Please note: My very wise and diligent mother has advised against posting this. As she is almost always correct in matters such as these, as well as most others, I do this with only the best of intentions and with a full awareness that chances are good that my most devoted and sage mother is correct, and that I am perhaps sacrificing the successful future I plan to enjoy, as delineated below, for the sheer kicks I get out of spending a dozen minutes writing such a thing after spending several hours upon hours researching options for my eventual return to academia.
Secondly, please note that this return to academia will not occur within this calendar year, and most likely, if all plans go ahead, my graduate education will not begin within the next three years. But before then, I plan to return to school to take further classes at the undergraduate level, and face the difficult task of placing my varied interests under the banner of one or two departments of study.
Statement of Intent:
I plan to have achieved some degree of clarity by the age of 30. Until then, I would like to be granted permission to spend time among the smart people at your institution. (Insert name of world-class institution of higher learning here.)
As far as the “analytical problem or question” I would most like to pursue, I shall explain it thusly:
Be it understood, henceforth, that my group of friends is unerringly intelligent and many would say, quite beautiful. More scientifically put, in the 95th percentile of intelligence, at the very least.
Why, then, is it that I, and the majority of the people with whom I keep company have such persistent difficulty in deciding how to spend our time?
Is it the sheer plethora of options now available to people of intelligence, wit, and not particularly limited economic means?

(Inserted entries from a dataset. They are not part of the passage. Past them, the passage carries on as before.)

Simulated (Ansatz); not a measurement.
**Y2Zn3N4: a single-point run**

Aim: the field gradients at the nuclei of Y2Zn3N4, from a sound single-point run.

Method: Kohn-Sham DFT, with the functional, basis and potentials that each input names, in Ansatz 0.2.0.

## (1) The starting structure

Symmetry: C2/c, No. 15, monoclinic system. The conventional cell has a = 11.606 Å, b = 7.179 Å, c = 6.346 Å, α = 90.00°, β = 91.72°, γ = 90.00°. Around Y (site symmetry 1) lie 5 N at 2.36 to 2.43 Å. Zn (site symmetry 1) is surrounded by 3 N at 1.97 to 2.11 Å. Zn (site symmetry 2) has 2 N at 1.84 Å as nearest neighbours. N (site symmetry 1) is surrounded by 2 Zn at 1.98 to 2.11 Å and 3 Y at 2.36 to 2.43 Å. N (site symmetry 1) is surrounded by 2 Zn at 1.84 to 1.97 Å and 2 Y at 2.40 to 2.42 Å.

In their highly acclaimed followup to Freakonomics, Superfreakonomics, Steven Levitt and Stephen Dubner point out that in previous years intelligent women almost unfailingly became schoolteachers. This is no longer the case, as there are many other options available, and, I might add, a rather dire shortage of positions for new schoolteachers in our beloved home country of Canada.
Or is our uncertainty derived from the pressures of a modern life? Our focus torn among competing stimuli, our brains alert and sensitized from morning to evening?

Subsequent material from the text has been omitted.